If $a_n\in B_{n-1}$ we put $\I_n=\I_{n-1}$. So assume that 
$a_n\notin B_{n-1}$ and notice that the set $B$
of all (well defined) numbers $\p_{\gamma_1}\circ\cdots\circ\p_{\gamma_r}(a_n)$
has at most $2^{|\I_{n-1}|}$ elements and that $a_n\in B\subset A\setminus B_{n-1}$.
Find an $h>0$ small enough that for every $b\in B$ the interval $(b-h,b+h)$
is disjoint with the set 
$\{d_1,\cdots,d_n\}\cup B_n\cup
\{b_\gamma\pm h_\gamma\colon\gamma\in\Gamma_{n-1}\}$
and that $A\cap (b-h,b+h)$ is symmetric with respect to $b$. 
Moreover, decreasing $h$ if necessary, we also require that
$\{b\pm h\colon b\in B\}$ is disjoint with $A$.
We define $\I_n$ as $\I_{n-1}\cup\{(b-h,b+h)\colon b\in B\}$.
It is easy to see that $\I_n$ is as desired. 

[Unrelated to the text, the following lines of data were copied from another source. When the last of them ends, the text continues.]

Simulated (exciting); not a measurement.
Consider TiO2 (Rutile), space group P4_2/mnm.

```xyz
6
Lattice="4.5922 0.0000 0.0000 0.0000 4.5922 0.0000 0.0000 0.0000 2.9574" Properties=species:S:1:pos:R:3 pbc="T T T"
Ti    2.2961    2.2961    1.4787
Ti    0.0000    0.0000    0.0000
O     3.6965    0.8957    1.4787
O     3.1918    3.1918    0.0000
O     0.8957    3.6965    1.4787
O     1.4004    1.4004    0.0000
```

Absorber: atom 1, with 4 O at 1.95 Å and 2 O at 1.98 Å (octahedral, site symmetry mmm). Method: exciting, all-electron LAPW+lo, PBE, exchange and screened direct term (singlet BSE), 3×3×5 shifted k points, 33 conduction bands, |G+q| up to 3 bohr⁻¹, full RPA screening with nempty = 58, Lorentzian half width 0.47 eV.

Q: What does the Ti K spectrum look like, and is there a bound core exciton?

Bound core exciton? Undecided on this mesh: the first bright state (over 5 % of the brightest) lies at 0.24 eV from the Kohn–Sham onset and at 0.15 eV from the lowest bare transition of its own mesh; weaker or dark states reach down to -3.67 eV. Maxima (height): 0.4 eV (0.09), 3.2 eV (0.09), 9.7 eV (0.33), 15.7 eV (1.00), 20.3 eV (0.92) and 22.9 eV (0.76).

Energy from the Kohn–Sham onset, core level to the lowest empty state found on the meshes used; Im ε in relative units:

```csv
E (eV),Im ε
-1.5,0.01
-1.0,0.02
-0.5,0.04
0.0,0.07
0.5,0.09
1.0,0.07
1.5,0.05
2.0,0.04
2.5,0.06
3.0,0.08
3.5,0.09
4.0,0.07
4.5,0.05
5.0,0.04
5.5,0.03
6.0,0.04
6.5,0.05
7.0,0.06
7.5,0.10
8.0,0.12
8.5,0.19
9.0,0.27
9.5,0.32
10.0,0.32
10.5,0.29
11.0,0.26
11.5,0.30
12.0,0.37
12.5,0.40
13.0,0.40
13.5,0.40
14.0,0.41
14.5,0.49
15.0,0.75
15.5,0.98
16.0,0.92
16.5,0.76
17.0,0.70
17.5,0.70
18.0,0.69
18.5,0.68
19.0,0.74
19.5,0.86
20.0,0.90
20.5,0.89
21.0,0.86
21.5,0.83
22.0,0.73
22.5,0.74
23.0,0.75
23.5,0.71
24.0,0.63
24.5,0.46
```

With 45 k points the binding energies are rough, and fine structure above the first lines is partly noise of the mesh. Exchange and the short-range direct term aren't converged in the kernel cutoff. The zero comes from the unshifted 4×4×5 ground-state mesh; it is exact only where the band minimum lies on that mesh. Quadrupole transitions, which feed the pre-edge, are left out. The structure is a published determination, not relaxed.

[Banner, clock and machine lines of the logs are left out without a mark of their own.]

In what follows we will write 
$y=\p_{\gamma_1}\circ\cdots\circ\p_{\gamma_r}(x)$
only when all $\gamma_i$'s are from $\Gamma=\bigcup_{n<\omega}\Gamma_n$ 
and the value of the composition is well defined.
Note also that if $y=\p_{\gamma_1}\circ\p_{\gamma_2}(x)$ and 
$I_{\gamma_1}\subsetneq I_{\gamma_2}$ then we have also
$y=\p_{\gamma_2}\circ\p_{\gamma_1^\prime}(x)$,
where $b_{\gamma_1^\prime}=\p_{\gamma_2}(b_{\gamma_1})$. 
From this and the fact that $\p_\gamma\circ\p_\gamma(z)=z$
for every $z$ we can conclude that
\begin{description}
\item{($*$)} If $y=\p_{\gamma^\prime_1}\circ\cdots\circ\p_{\gamma^\prime_s}(x)$
    there exists an $r\leq s$ of the same parity that $s$ and 
    $\gamma_1,\ldots,\gamma_r\in\Gamma$ such that
    $y=\p_{\gamma_1}\circ\cdots\circ\p_{\gamma_r}(x)$
    and $I_{\gamma_1}\supsetneq\cdots\supsetneq I_{\gamma_r}$.
\end{description}

Notice also the following two facts. 
\begin{description}
\item{(A)} If $y=\p_{\gamma_1}\circ\cdots\circ\p_{\gamma_r}(x)$
    and $r$ is odd then $y\neq x$. 
\end{description}

Indeed, by ($*$) we can assume that 
$I_{\gamma_1}\supsetneq\cdots\supsetneq I_{\gamma_r}$. 
But this means that $x$ and $y$ are on the different sides of 
$b_{\gamma_1}$, so they are not equal. 

\begin{description}
\item{(B)} For every $x_0\in\real\setminus A$ there exists
a $\delta=\delta_x>0$ such that for every $x\in(x_0-\delta,x_0+\delta)$
if $y=\p_{\gamma_1}\circ\cdots\circ\p_{\gamma_r}(x)$ 
and $r$ is odd then $y\neq 2x_0-x$. 
\end{description}

To see it, first notice that 
\begin{eqnarray}\label{eqThm1}
y=\p_{\gamma_1}\circ\cdots\circ\p_{\gamma_r}(x)
= -x - 2 \sum_{i=1}^r(-1)^{i}b_{q_i}.
\end{eqnarray}
Now, if $2x_0-x=y=\p_{\gamma_1}\circ\cdots\circ\p_{\gamma_r}(x)$ 
then $x_0=-\sum_{i=1}^r(-1)^{i}b_{q_i}\in G(A)$. 
In particular, if $x_0\notin G(A)$ then (B) holds for any $\delta>0$.
Thus, we can assume that $x_0\in G(A)\setminus A$,
that is, $x_0=d_n$ for some $n<\omega$. 
Note also that if $x_0$ does not belong to any $I_\gamma$ then 
$y$ stays on the same side of $x_0$ that $x$ does and, once again, 
any $\delta>0$ works. 
So we can assume that $x_0$ belongs to some $I_\gamma$ which, by (7),
must belong to $\I_{n-1}$. 

Let $I_{\gamma}$ be the unique 
shortest interval such that $x_0 \in I_{\gamma}$ and let $\delta>0$ be 
such that
$(x_0-\delta,x_0+\delta)
\subset(b_\gamma - h_\gamma,b_\gamma + h_\gamma)
\setminus\{b_\gamma\}$. We will show that this $\delta$ satisfies (B).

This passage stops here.